Posted by: Debra Kolkka | October 12, 2011

Porcini mushrooms for dinner

We were too full from our delicious lunch in Lucca yesterday to cook our mushrooms, so we made a mushroom risotto tonight.

20111012-085203.jpg

I still have fresh thyme growing on the balcony and the flavor works very well with the mushrooms.
After the risotto we ate the beautiful figs that lovely Caroline from Rosalena B&B in Ponte a Serraglio dropped in for us. They are the last figs of the season from her tree and they were wonderful. Thank you Carolyn.

20111012-085507.jpg

Jane, the amazing chef from Del Sonno has promised to talk to me about her cooking soon. Perhaps she can give us some tips on porcini mushrooms while they are still about.


Responses

  1. Oh boy – mushroom risotto would really hit the spot now! Tummy officially growling…

    • The risotto was great and the figs were delicious too.

  2. Your risotto looks amazing!!!!!!!

  3. I could do with that risotto right now – It looks sooooo appetising in the picture! …. and the succulent figs, yes, figs any time… aaah….a culinary heaven. What about an English Shepherd’s Pie for some comfort food, too? Foods around the globe have a story to tell; and your blog, Deb, attracts those lovely stories. It’s great we learn recipes from locals who love to cook and share their food.

  4. I officially approve of mushrooms and thyme together! It goes perfectly!

    • Thyme does work very well with the mushrooms. I’ll be doing that again.

  5. A few days ago I found notes I had written in 1980 when living with a branch of my family in the Piemontese countryside, I had written about the gathering and cooking of mushrooms and how during the season about the different varieties that were brought to the kitchen. The first to appear were the porcini to then be followed by about ten other varieties. After weeks of eating mushrooms in every way conceivable I ended the notes by saying that I didn’t care to eat another mushroom ever again… Now here in California when I see the sky-high prices of course I’m wondering just what was I thinking back then? Thankfully I have a nephew who took classes on mushroom hunting who is starting to supply me with wild varieties. Sadly for the second year in a row because we here in the Central San Francisco Bay Area haven’t had a true summer my ten fig trees haven’t produced a single fruit, looking at your photo of the figs makes me want to weep, the photo of the mushroom risotto shows what the dish should look like, mmm, buono!!!… Grazie.

    • I hope your trees produce some figs eventually. I love them, black, green, any figs.

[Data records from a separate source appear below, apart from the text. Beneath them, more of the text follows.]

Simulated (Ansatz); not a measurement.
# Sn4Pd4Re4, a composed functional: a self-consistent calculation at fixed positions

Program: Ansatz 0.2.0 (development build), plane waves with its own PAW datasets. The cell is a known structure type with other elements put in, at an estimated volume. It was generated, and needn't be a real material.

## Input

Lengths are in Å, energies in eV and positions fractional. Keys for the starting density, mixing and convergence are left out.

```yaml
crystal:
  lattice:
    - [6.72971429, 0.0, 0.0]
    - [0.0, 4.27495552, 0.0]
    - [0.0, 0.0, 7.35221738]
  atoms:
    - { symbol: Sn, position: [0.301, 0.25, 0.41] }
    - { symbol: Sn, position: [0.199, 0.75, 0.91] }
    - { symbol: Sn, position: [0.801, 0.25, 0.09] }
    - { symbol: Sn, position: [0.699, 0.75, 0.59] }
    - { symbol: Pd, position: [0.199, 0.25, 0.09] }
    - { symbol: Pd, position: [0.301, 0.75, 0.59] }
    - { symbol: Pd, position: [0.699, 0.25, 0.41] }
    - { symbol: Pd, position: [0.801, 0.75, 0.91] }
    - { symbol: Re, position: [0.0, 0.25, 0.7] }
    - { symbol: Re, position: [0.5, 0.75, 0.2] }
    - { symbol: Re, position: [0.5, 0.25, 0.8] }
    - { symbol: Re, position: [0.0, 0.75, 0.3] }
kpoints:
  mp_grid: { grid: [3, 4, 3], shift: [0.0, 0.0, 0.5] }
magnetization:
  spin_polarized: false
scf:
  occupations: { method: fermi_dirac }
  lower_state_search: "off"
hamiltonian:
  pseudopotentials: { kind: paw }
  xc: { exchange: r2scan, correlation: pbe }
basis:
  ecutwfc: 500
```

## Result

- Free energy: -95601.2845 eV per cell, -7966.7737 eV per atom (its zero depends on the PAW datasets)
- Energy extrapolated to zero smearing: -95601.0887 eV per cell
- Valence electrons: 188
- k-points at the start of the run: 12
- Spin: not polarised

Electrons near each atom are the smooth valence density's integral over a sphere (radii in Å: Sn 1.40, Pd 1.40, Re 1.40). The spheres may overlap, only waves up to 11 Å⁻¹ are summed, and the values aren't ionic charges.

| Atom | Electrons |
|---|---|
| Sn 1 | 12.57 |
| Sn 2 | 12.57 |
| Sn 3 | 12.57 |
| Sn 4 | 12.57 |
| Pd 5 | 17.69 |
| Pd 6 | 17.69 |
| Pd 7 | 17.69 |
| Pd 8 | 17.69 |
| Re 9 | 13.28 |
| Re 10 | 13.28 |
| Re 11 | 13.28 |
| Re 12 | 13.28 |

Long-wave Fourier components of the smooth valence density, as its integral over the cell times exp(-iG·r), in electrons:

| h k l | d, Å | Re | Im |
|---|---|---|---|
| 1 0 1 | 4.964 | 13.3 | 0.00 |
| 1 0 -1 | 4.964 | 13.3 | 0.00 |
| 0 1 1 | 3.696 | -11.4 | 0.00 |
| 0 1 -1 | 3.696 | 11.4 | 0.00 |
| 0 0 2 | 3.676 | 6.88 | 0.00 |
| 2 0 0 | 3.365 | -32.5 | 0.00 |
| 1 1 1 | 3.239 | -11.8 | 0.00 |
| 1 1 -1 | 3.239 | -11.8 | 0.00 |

  6. Sounds like an amazing meal!
    Kathy

  7. Do you dry the mushrooms for use later in the season?

  8. The risotto looks yummy. How lovely to get figs freshly picked from a friend’s tree,

  9. Can’t wait to get to the village & hopefully there will still be some porcini about for me to gobble up –

  10. Those figs look so inviting!

  11. Porcini and figs- my two favourites. They look delicious

  12. mmm… looks delicious. I love funghi porcini! I think these mushrooms are not as preciated in Finland as they are in Italy, but our forrests are full of them and everyone can pick as many as they want.

    • I have some delicious dried mushrooms my lovely cousin in Finland gave me. I am looking forward to cooking those.

  13. In my opinion, the larger fresh funghi porcini grilled over a slow barbecue with a drizzle of olive oil mixed with garlic and herbs are fantastic.
    Another favourite: sliced funghi, chopped parsley, chopped garlic and white wine. Heat some olive oil in a heavy pan, cook the garlic without burning it, add the funghi, reduce the heat and add a good glass of white wine. Allow 3 further minutes of cooking and ready!
    Debra, do you grow just thyme or “nipitella”? This is the local thyme variety which has a slight “minty” flavour. It grows wild in the area and this is what has been traditionally used in Tuscany to flavour funghi.
    The reason why it is so easy to find funghi porcini in our area is the amount of chestnut trees that we have. As long as they will be there, we will have funghi porcini, the poor man’s steak….
    By the way, I do not like the combination funghi-tomato sauce…. I prefer to use white sauce.

    • I don’t have nipitella growing, but I have seen it. I like your cooking suggestions and will give them a try. I don’t like the mushrooms with tomato either.

  14. I’m so glad to know the figs found their way to you and weren’t too squished! Rod dropped them off on his way by and I wasn’t sure how well I’d explained where you live. Stunning photos!

  15. These wonderful porcinis and the fresh figs sound like the most divine dinner 🙂

  16. What a feast! Those fresh figs look amaaaazing…still a couple of months off fig season here, I think…

  17. Perfect sounding meal Debra. I wish I was having that for dinner tonight… I want someone to cook for me.

    • Drop by and I will cook you a feast.

  18. It looks great!!! Yummy!

  19. Wow I am so jealous….Gorgeous figs

    • I just love the taste of fresh figs.